Because the Muscovy is not a migratory bird like the mallards and Canada geese that populate the park, it's likely someone dropped them off at the park, he said.

The ducks had not caused a problem until recently, he said.

Kathy Rinehart, who works at the concession stand in the park, said the ducks had chased people up on picnic tables and nipped people.

When people complained to her, she told them to report the problem to the city. Rinehart is not a city employee.

The bite Saunders received convinced Stull that the animals should be removed, he said.

Stull said he has been nipped by ducks and hissed at by swans and Canada geese. A swan once even stole an ink pen from his pocket.

"They are wild animals and you should treat them as such," he said.

The Muscovy has been domesticated over the years. People like to eat the ducks as well as their eggs, Stull said.

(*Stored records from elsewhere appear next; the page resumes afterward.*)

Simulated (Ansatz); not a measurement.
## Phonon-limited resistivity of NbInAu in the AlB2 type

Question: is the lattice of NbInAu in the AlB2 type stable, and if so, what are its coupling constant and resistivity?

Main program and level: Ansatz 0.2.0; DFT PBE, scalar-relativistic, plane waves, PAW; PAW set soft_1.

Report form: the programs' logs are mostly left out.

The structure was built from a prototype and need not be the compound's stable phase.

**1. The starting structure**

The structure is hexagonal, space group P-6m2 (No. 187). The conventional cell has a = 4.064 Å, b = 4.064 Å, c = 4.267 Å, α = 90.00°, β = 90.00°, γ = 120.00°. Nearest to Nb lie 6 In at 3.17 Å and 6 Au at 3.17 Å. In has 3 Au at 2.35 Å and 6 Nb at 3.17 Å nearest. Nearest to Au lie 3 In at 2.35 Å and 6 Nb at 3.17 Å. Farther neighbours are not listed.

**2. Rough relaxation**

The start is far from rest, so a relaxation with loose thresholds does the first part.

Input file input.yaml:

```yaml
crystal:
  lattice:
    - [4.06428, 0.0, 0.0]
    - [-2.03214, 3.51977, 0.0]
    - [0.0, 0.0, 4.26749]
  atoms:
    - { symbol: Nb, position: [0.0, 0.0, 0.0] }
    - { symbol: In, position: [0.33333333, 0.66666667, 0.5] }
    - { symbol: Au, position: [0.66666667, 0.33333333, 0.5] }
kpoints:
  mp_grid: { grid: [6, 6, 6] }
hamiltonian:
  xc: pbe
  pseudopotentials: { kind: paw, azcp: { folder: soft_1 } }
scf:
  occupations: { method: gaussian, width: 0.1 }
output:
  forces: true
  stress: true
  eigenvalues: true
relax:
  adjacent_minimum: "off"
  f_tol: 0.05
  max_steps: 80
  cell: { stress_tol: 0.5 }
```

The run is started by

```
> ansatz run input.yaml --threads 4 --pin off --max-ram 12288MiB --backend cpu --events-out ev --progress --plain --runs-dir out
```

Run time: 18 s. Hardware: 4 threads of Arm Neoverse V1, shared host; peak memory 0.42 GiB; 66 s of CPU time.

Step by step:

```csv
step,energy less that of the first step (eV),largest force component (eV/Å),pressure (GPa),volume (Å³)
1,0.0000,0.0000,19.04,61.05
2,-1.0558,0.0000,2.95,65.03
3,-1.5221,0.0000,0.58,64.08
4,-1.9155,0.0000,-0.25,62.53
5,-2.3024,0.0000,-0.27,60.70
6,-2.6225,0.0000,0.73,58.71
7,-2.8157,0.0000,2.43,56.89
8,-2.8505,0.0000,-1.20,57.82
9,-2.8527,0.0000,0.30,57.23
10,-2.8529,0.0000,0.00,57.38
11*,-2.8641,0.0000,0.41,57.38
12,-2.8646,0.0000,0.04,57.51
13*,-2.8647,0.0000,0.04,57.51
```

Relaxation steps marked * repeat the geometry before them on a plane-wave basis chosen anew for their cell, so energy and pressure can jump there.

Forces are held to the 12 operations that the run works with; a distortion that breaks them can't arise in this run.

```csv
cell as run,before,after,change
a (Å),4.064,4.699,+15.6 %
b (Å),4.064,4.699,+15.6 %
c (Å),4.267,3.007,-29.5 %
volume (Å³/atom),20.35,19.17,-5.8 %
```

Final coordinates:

As for the Muscovy nests in City Park, Stull said the more even-tempered mallards have taken over sitting on the eggs.

When they hatch, "it'll be like the ugly duckling story, I guess," he said.

Rinehart said she thinks the Muscovy adults now live in Rest Haven Cemetery and survived the severe storms that hit the night they were taken there.

Stull could not confirm their location.

The large Muscovy males can weigh 10 to 15 pounds. Most of the females are 5 to 7 pounds but can reach up to 10 pounds, according to information from Oklahoma State University.

Their feet are equipped with strong, sharp claws for grabbing tree branches and roosting, the university said.

They do not swim as much as most ducks because their oil glands are under-developed, it said.

Ducks do not carry rabies, said Becky Sauceda, sanitarian at the Washington County Health Department.